There was a time when the very idea of sex and violence in a cartoon was so antithetical it would draw an audience on the novelty alone.
Fritz The Cat was the first of its kind to receive an X rating and audiences flocked, making it a midnight movie staple and a forerunner for cult cinema as a recognised and marketable genre.
These days cartoons like South Park exceed the boundaries pressed by Fritz on a weekly basis. But it is important to take the film in its historical context before judging it too harshly.
Though it may appear dated today, the very things that made it audacious for its time serve as an important document to the effort to exceed limitations.
You name a hot topic of the late 60s/early 70s and Ralph Bakshi went after it.
Based – loosely – on Robert Crumb‘s groundbreaking underground comic, Bakshi took Fritz – a cool, hip and oversexed cat – and tried to paint a portrait of 60s America and its shortcomings.
He attempted to shock with both a raunchy sex comedy and biting political drama. However, the film – like the counterculture that inspired it – didn’t really succeed on either level.
We meet our hero Fritz as he begins his descent into proverbial madness.
The cast of characters is meant to be representative of race, colour and creed, all in the guise of different animals.
The story is simple enough. Fritz the cat is a college student in New York and he is out to get laid. At the park, he meets three girls, who he impresses enough with his hackneyed ‘philosophy’ to entice them to an apartment for sex.
From there, Fritz goes on a series of misadventures, running from the cops (represented as pigs), burning his college dorm, winding up stoned in Harlem with the crows (the film’s depiction of blacks), starting a riot and ultimately meeting up with the ‘real’ revolution – a crypto-fascist gang plotting to blow up a power plant somewhere in the American Southwest.
Like Fritz, the movie is confused about what it wants. Overall it has a ‘groovy’ late 60s/early 70s feel to it.
Unfortunately, it drags severely in most places and skips around from vignette to vignette without any real theme to connect them.
The most important break with tradition was that here was a cartoon written for adults.
But beyond the fact that animated characters were naked and having sex, Fritz broke other ‘rules’ of animation also.

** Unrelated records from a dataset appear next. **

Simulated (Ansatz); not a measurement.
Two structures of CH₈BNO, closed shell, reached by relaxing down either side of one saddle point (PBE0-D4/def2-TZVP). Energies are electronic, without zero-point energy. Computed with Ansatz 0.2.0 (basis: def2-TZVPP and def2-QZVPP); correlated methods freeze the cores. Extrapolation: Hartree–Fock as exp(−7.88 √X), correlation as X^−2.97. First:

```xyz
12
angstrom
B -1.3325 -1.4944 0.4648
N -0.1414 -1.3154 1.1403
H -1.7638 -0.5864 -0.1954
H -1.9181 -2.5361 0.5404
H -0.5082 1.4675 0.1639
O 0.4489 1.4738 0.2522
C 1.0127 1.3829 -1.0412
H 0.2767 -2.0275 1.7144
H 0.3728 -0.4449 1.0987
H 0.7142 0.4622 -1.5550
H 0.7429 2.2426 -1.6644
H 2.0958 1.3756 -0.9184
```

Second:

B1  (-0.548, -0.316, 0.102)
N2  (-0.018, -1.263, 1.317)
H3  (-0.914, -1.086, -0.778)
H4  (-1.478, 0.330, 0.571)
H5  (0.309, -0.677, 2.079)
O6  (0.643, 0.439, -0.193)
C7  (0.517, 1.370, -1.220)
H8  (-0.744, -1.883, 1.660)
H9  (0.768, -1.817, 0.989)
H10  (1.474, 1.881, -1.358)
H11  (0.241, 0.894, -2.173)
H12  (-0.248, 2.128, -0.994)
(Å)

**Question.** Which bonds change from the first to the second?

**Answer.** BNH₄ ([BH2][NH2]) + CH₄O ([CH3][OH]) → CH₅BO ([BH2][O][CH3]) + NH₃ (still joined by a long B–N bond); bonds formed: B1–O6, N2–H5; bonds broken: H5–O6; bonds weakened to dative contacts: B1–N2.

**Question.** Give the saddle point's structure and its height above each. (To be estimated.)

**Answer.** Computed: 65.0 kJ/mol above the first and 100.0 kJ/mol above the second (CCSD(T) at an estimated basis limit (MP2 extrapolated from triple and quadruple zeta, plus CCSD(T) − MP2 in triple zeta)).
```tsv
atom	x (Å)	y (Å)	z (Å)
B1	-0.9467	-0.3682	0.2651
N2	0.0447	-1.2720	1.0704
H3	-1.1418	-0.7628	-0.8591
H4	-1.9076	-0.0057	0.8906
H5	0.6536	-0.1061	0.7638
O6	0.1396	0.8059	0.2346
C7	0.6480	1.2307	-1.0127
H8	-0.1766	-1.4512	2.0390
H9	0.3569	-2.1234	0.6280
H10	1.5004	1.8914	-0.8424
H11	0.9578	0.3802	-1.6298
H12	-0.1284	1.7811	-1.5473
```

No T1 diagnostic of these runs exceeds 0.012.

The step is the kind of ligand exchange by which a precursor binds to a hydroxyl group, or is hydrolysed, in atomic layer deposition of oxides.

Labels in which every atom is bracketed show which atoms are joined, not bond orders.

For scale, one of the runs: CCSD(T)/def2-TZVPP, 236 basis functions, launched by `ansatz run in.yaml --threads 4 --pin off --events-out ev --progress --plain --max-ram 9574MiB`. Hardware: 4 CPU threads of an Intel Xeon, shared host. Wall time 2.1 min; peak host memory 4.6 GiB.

Most of the backgrounds are minimalist, with only line drawings instead of the rich Disney-style detail. Bakshi overlays his animation with colour gels, reinforcing the psychedelic world that Fritz sometimes lives in.
There are parts of the film in which characters react against a black background with few, if any, further details. Instead, music adds depth to the animated scenes – and Bakshi uses it extremely well.
Bakshi did not return for the 1974 sequel, The Nine Lives of Fritz the Cat, which saw Fritz – married to a shrew and living on welfare – getting stoned and hallucinating various alternate lives, including working as Adolf Hitler’s personal orderly!.